Born and raised in Montclair, astronaut Buzz Aldrin will be honored this autumn by the New Jersey Chamber of Commerce during its second annual Innovation Gala.
The iGALA 2.0 will also feature Shirley Ann Jackson, who served as president of Rensselaer Polytechnic Institute and chair of the Nuclear Regulatory Commission during the presidency of Bill Clinton, and Michio Kaku, a professor of theoretical physics at CUNY, author of eight books, and host and science expert on numerous television shows.
The N.J. Chamber's gala will also celebrate science-fiction movies that inspired actual innovations.
The event will be held Oct. 26 at The Palace in Somerset.
"Buzz Aldrin is obviously a great New Jerseyan, the second man to walk on the moon," Chamber of Commerce Communications Manager Scott Goldstein told The Montclair Times. "We're excited to be bringing him back."
The Chamber will present its Lifetime Innovation Achievement Award to Aldrin, who flew on Apollo 11 and landed on the moon with Neil Armstrong on July 20, 1969.
The 46th anniversary of humankind's first lunar landing will occur 11 days from now.
Goldstein noted that Jackson will receive the N.J. Chamber's inaugural Alice H. Parker's Women Leaders in Innovation Award. Her accomplishments include working in New Jersey at Bell Laboratories and as a professor of physics at Rutgers University. Jackson was the second African-American woman in U.S. history to earn a doctorate in physics.
The Parker Award is named after Alice H. Parker, who resided in Morristown and developed "an early concept of the modern home heating system," according to "N.J. All-Time Greatest Innovators," an article in a N.J. Chamber publication. "Her system gave birth to the thermostat and the familiar forced-air furnaces in most homes today, replacing what was then the most common method for heating - cutting and burning wood in fireplaces or stoves."
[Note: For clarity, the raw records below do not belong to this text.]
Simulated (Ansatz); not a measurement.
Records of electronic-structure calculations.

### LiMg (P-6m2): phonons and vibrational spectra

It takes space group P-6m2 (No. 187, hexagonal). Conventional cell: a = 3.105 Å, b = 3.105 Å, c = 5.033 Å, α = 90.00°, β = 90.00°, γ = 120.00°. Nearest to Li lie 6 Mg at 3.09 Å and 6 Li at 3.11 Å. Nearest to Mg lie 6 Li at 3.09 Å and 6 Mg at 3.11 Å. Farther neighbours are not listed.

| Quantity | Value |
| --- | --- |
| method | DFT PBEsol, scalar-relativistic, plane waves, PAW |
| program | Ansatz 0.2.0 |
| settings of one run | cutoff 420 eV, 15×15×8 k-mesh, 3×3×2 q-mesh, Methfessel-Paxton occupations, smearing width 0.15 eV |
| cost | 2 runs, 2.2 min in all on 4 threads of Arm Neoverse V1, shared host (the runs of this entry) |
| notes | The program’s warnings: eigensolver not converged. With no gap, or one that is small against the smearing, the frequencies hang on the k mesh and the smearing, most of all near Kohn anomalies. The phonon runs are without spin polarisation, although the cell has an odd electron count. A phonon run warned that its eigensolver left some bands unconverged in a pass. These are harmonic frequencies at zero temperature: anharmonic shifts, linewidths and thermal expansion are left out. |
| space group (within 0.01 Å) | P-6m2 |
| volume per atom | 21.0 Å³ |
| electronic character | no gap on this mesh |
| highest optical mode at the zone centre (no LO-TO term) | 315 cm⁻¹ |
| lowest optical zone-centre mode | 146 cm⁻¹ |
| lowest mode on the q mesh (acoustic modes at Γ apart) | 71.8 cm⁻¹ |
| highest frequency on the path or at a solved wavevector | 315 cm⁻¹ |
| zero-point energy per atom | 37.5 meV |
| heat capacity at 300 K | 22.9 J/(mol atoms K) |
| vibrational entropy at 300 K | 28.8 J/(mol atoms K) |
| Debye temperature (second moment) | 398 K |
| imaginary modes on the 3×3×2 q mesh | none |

"Very little is known about Alice Parker," observed Goldstein, who said she had received a certificate in 1910 from Howard University's academy. He urged anybody with knowledge of Parker to contact the New Jersey Chamber of Commerce.
A co-creator of string field theory, a branch of string theory, Michio Kaku hosts two weekly radio programs, "Science Fantastic" and "Explorations in Science." He's been a guest on many television programs, including "The Colbert Report" with Stephen Colbert of Montclair. Kaku will be iGALA 2.0's keynote speaker.
A N.J. Chamber release states: "In the weeks leading up to the gala, the N.J. Chamber will reveal the Top 15 inventions that were born out of science fiction movies, TV and books. Mark Twain, for example, uncannily described the Internet in a story he wrote in 1898. Jules Verne described an underwater vehicle that inspired the submarine in 1870 when he wrote 'Twenty Thousand Leagues Under the Sea.' And Star Trek's Captain James T. Kirk used a communicator on the 1960s show that inspired the cell phone.
"Many of the innovations inspired by science fiction were invented in New Jersey," the Chamber stated. "That's why we will celebrate."
Scott said Buzz Aldrin, Shirley Ann Jackson, and Michio Kaku epitomize the skills of science, technology, engineering and mathematics.
"Innovation is the heart of the business community in New Jersey," Scott said.